It's strange that since I've switched to tmux and vim, I vastly prefer it to any other setup. I even ssh/tmux/vim pair when the person is sitting right next to me -- it's just so much more comfortable.

What's even stranger is that I have returned to an almost all-terminal existence - vim (and emacs for org-mode :-) ), mutt, irssi (connected to slack...), cmus (for music). The only thing I use X for is my browser.

Wow, this really is the holy grail for my small team. We have junior developers who would really gain a lot to see the senior's programming, but still able to work on other things at the same time.

I wish JetBrains also had this!

Yeah me too, I was looking for a plugin the other day but came up empty
How does watching someone type help a junior? It seems incredibly awkward, and they could just view the finished result instead.
As was posted somewhere else in the thread, Floobits is a collaboration plugin that supports the IntelliJ family of IDEs, as well as Sublime, emacs, and neovim.

It works really well, even cross-editor. Though I've had a few issues when two users are editing lines too near each other (but the last time I used it was almost a year ago).
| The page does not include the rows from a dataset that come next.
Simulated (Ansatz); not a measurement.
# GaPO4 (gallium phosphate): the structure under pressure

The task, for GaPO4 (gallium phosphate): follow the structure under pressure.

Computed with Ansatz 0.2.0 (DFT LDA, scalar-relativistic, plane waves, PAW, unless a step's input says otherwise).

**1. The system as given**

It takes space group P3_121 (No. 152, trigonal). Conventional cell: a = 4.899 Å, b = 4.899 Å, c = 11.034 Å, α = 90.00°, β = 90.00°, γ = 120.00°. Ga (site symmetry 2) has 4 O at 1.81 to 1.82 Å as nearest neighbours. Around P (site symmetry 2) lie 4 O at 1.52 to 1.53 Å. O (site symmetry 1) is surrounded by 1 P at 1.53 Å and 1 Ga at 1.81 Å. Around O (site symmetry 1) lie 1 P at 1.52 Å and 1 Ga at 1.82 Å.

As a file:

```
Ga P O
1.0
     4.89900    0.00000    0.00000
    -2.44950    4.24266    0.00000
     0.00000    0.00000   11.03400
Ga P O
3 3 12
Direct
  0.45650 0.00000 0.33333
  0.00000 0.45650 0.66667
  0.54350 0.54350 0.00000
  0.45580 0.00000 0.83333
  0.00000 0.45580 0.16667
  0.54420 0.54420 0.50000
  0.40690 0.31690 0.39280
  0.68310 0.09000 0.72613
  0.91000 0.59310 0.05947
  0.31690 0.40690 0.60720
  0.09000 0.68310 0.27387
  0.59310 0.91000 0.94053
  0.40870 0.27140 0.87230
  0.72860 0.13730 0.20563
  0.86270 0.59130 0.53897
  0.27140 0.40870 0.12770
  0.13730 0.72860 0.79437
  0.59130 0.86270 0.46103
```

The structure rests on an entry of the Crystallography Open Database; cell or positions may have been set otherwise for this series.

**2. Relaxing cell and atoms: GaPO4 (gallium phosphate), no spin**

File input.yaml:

Most people hate pair programming. I opened up pairprogram in freenode IRC. When people had problems in other programming channels and I suggested to pair program to work it out, most refused. They just wanted the answer pastebin to them. I used http://tmate.io/ running inside an LXC container running inside a VM.
I think your experience has been skewed by doing pair programming with someone on the internet, as opposed with a coworker or lab mate. Very different dynamic when you're pairing on something you'll personally work on again, as opposed to just fixing someone else's problems.
I'm always fascinated how the editors we use tend to bloat. It seems like they get more and more features till they are a full blown IDE. I come from a Unix/Vim background and I thought "can Vim have a pair program… uh… wait! WAT?!" It does and it is call TMUX/GNU Screen. See in the Unix world programs do one thing and they do it well. You compose them or layer them to accomplish a bigger picture. So running Vim edits text while running TMUX/Screen lets you pair with multiple tabs and/or interact with the same Vim instance. So again I must ask "Why do text editors need to feature creep?"
In the case of Atom (as Emacs), it is fine because it's modular. So if you don't need said feature, just don't install it.

It's incredibly convenient to just install an extension, as opposed to an external program, configure paths and the like.

vim is 2.7 MB. How big is Atom?

Edit:

Jesus guys, enough with the white knighting for Atom. I think you should use whatever editor you want, I'm just countering the point that it's not bloated because it's modular.

Frickin' enormous, but at the end of the day if someone is productive in vim, use vim. If they're productive with Atom, use Atom.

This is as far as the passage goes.